Then we learned that Marissa Mayer, the newly appointed CEO of Yahoo, is six months pregnant and plans to take almost no time off when her baby is born. Suddenly the War on Women seemed to morph into Women Warring.
Tweets thrummed, the blogosphere went bananas and print editorials proliferated as pundits, professionals and feminists began to duke it out. Could women really balance work and family life without one or the other getting short shrift? Was Ms. Mayer, who plans to take only three weeks maternity leave, working all the while, setting a bad precedent for other career-minded moms? What kind of pressure does this put on high-powered career women, and what if Ms. Mayer fails in her new post, or needs to take a longer maternity leave?
Missing to a large extent in all of these debates, it seems to me, was the opportunity to address and advocate for some important issues that affect all our lives but carry particular urgency for women. For example, only four percent of Fortune 500 companies are currently headed by women. Aside from the obvious fact that means men control 96 percent of corporate America, with everything that implies about our capitalist/consumer culture, it speaks volumes about the lack of institutional support for both women and men in parenting, and in living sane, manageable lives.
To her credit, Ms. Slaughter, who forfeited a powerful position in Washington, DC to return to flexible academic work so she could be present for her teenage son, recognized the class issues inherent in her argument. "I am writing for my own demographic -- highly educated, well-off women who are privileged enough to have choices in the first place," she wrote. That meant she had career mobility free of transitional issues. And like Ms. Mayer, who got a multi-million dollar five-year package, she could hire full-time childcare providers who do not have such choices.
But what an opportunity she and followers of Ms. Mayer's situation missed to underscore the absence of sound childcare policy in this country! Families seeking accessible, affordable, quality care struggle daily in search of safe, stimulating environments in which to entrust their children. And the need only grows more pressing as women enter the workforce in record numbers either from choice or necessity. Women with choices about childcare and workplaces are perfectly poised, and sufficiently secure, to raise awareness about these issues and to press for policies that address them. To do so would be the highest form of mentoring.

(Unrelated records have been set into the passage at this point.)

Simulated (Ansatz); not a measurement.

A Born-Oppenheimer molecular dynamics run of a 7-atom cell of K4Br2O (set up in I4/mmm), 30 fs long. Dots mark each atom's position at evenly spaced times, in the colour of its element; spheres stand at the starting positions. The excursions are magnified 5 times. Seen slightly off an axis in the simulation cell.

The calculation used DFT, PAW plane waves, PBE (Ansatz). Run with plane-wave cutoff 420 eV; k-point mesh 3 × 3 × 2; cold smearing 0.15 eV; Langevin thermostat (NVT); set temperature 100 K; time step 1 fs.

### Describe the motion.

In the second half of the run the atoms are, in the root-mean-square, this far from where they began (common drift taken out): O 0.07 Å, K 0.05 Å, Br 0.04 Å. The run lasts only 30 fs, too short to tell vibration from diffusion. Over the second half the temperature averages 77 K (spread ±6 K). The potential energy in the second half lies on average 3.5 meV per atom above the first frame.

Unlike every other country in the "developed" world, we have no federal laws ensuring paid maternity leave for a reasonable amount of time and no laws allowing for appropriate paid leave to care for sick family members. As Allison Stevens pointed out in WomensEnews when the controversy over Ms. Slaughter's article erupted, our culture still frowns upon flexible hours, undervalues part-time work, and believes ""face-time' is more important than work product."
The feminists who reacted viscerally to Ms. Slaughter's article in the fear that it would be harmful to working women missed her message, in my view. She wasn't telling young women to stay home till their kids were grown. She was arguing for leadership that supports family-first values, underscoring that such support means seeing to it that more women are elected to policymaking positions. "We may need to put a woman in the House before we are able to change the conditions of the women working at Walmart," she concluded.